The European Commission on Thursday asked Hungary to abolish a tax on telecommunications companies.
"The Commission considers this tax is illegal under EU telecoms rules because revenue from the taxes is used for the Government's central budget and not for meeting the specific costs of regulating the telecoms sector," the body said.
The Commission also noted that Hungary had failed to consult with telecoms in an appropriate manner on the tax, as required.
The tax -- between 0% and 6.5% of gross revenue, excluding VAT -- was introduced in 2010 as one of three "crisis taxes" also levied on the retail and energy sectors.
The government targets revenue of HUF 161bn from the crisis taxes this year, including about HUF 61bn from the telecoms sector.
The Commission's request to Hungary to abolish the tax takes the form of a "reasoned opinion" under EU infringement procedures. Hungary now has two months to inform the Commission of measures taken to comply with EU telecoms rules. If it fails to do so, the Commission may refer Hungary to the EU's Court of Justice.
The Commission opened an infringement proceeding against Hungary concerning the tax in March 2011.
Charges by member states on telecoms may only cover certain administrative and regulatory costs. At the same time, they should be objective, transparent and proportionate and should be adjusted if appropriate. Interested parties must also be consulted in an appropriate manner of any amendments to the charges.

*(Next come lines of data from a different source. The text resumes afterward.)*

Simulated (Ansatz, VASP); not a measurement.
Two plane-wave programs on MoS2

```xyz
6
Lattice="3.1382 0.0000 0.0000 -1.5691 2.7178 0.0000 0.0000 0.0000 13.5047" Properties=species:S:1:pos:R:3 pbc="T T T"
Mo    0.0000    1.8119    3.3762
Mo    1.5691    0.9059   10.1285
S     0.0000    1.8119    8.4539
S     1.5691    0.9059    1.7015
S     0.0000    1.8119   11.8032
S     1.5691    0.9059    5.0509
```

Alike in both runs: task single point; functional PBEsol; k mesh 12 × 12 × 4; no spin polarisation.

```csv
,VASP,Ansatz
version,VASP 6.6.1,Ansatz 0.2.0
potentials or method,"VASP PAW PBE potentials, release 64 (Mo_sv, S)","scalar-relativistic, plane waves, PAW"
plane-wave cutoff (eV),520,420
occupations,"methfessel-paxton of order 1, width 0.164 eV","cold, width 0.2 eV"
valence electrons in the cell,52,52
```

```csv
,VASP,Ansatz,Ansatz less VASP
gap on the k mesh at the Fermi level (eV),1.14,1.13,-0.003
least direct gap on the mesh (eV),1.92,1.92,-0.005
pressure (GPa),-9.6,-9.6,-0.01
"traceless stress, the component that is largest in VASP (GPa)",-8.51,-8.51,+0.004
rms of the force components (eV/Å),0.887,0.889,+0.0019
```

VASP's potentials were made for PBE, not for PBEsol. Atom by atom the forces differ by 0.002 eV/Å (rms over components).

Answering a question at a press conference in Brussels on Thursday, Commission spokesman Jonathan Todd said revenue from the tax went directly into the government budget, which "according to the Commission's stand is not in line with the related union regulations". "Fees paid by telecommunications service providers may only be used to cover certain administrative and regulatory costs," he said.
In March 2011, the Commission referred Spain and France to the EU's Court of Justice for levying charges on telecoms in breach of EU telecoms rules.
Prime minister's spokesman Péter Szijjártó said after the Commission's announcement on Thursday that the government saw no reason for any change with regard to the telecoms tax.
"The sharing of the burden and a proportional participation in this [sharing] is a European value. The profit-based tax on telecommunications companies, among others, was levied with the aim of giving these companies the chance to share proportionately in the public burden. For this reason, the government of national affairs believes there is no reason for change, and it is ready to take up the case before the European Court too," he said in a statement sent to MTI.
Telecoms asked by MTI declined to comment on the Commission's announcement.